Exposing kubernetes pods on local network

duckhead92

Cadet
Joined
Oct 17, 2023
Messages
3
OK, I have a TrueNAS SCALE running on 192.168.1.2, with a DNS name of nas. That is great and working well. I've installed several Kubernetes pods with web interfaces. What they are isn't that important, so we'll just call them A, B, and C.

A has a web interface on port 30200. B on 30201, and C on 30202.

So, I can access A by http://192.168.1.2:30200. And, that works just great. But, what I really want to do is to access it by http://A.nas . As of now, I have a CNAME defined for A.nas, and going to http://A.nas:30200 takes me where I want to go. So, 1/2 way there.

Now, I need some kind of proxy-server to rewrite A.nas to 192.168.1.2:30200. Great, there are lots of options for that. As a matter of fact, I saw there is a pod for nginx-proxy-manager. So, I installed that (and worked around some weird installer issue.) And configured a redirection host for A.nas to go to 192.168.1.2:30200 . But, at no point did it ask or tell me what I connect to so that I go through the proxy-manager. As a result, going to http://A.nas sends me to the main TrueNAS interface, and not the web interface for A.

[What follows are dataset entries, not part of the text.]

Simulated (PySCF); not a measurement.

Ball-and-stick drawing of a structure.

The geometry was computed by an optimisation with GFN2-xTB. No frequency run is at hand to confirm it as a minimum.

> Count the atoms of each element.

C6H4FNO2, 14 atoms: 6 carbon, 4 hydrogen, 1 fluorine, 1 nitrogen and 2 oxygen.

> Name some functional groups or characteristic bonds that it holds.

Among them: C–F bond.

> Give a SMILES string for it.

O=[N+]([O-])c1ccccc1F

Is there an approved way of doing this on a TrueNAS box? If so, what is it?
 

duckhead92

Cadet
Joined
Oct 17, 2023
Messages
3
OK, it sounds like I want is Traefik and not nginx-proxy-manager. The setup looks a lot more like what I'm expecting, so I guess this issue is resolved. Now to make Traefik work.
 

Upuv

Cadet
Joined
Mar 10, 2023
Messages
9
I ran into that exact same problems.

In the end I built a vm to run nginx and a few other tools. I now have cnames all pointing the the same nginx vm. Where I either reverse proxy or redirect to a host port combo. Not a perfect solution but since I couldn't get the other app/containers to work I went with this.

I also use the vm as a jump host to get to the container and app shells. So I can ssh rather than go through the web terminal interface.